As we chatted at his birthday party, I started to wonder if our paths might have crossed on more than one occasion over the years. After all, our birthdays are less than a month apart and we both started playing in bands at an early age. Actually Johnny started when, at age five, he was given a used trumpet by his uncle. I didn’t start until I was 13. I lived in a larger community than Tillsonburg and, in addition to adult bands, we had a boys’ band. His first band experience was with the Tillsonburg Citizens’ Band.
A few months ago I mentioned in this column how small-town summer-band tattoos were a significant part of a band member’s life. I had played in many such tattoos in Southwestern Ontario. As we chatted, it turned out Johnny had not only played in many of the same tattoos, he had played trumpet solos in these events. As for music festivals, such as those in Waterloo or the Stratford Music Festival with Professor Thiele, the answer was the same. We had both been at them.
As teenagers playing in community bands at the same tattoos and festivals, we never met. Even though we both joined the navy at the same age and at about the same time, our paths never crossed there. It was only years later that, in a musical situation reminiscent of our teenage years, we met, playing once again in a marching band. It may seem hard to believe today, but in the early 1960s the Toronto Argonauts had their own professional marching band which performed fancy routines on the field at all home games. Some may have thought that this was below one’s dignity or not in keeping with professional musical standards. However, why not get well paid to go to see the hometown team play football? So that is where we met.
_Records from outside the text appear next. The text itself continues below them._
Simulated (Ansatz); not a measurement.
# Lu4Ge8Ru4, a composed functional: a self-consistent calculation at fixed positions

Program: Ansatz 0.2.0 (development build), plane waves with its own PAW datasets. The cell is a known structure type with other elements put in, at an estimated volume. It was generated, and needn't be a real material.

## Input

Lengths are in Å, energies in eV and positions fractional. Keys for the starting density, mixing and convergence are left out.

While Johnny is best known for his trumpet virtuosity, he has won considerable acclaim as a writer and arranger. In fact, on more than one occasion he turned down attractive offers which might have brought him fame by writing for stage productions or getting involved in the Nashville scene. However, the trumpet, his all-abiding first musical love, second only to that for his wife Joan and their family, always won out. Offers which would inevitably have separated him from his trumpet were declined.
Even though he elected to stay home and play trumpet, Johnny certainly did not turn his back on writing. I couldn’t hope to count how many of his tunes could be heard on the radio in the 60s. His 1956 ballad Walk Hand in Hand could be heard on every radio station in those days. His writing wasn’t limited to that genre. He has been equally at home writing for trumpet and brass ensembles. Playing a few selections from the Johnny Cowell CDs in my collection, I am amazed at the broad gamut of his trumpet works. At one end of the spectrum there is his dazzling Roller Coaster, and on the other end, his Concerto in E Minor for Trumpet and Symphony Orchestra. While he is officially retired, he still practises on his trumpet regularly and is expecting to be a guest soon with the Hannaford Junior Band playing his composition Roller Coaster with members of that group.
As I sat down for a brief chat with Johnny and 94-year-old Eddie Graf, who is still playing and writing arrangements, I was humbled to say the least.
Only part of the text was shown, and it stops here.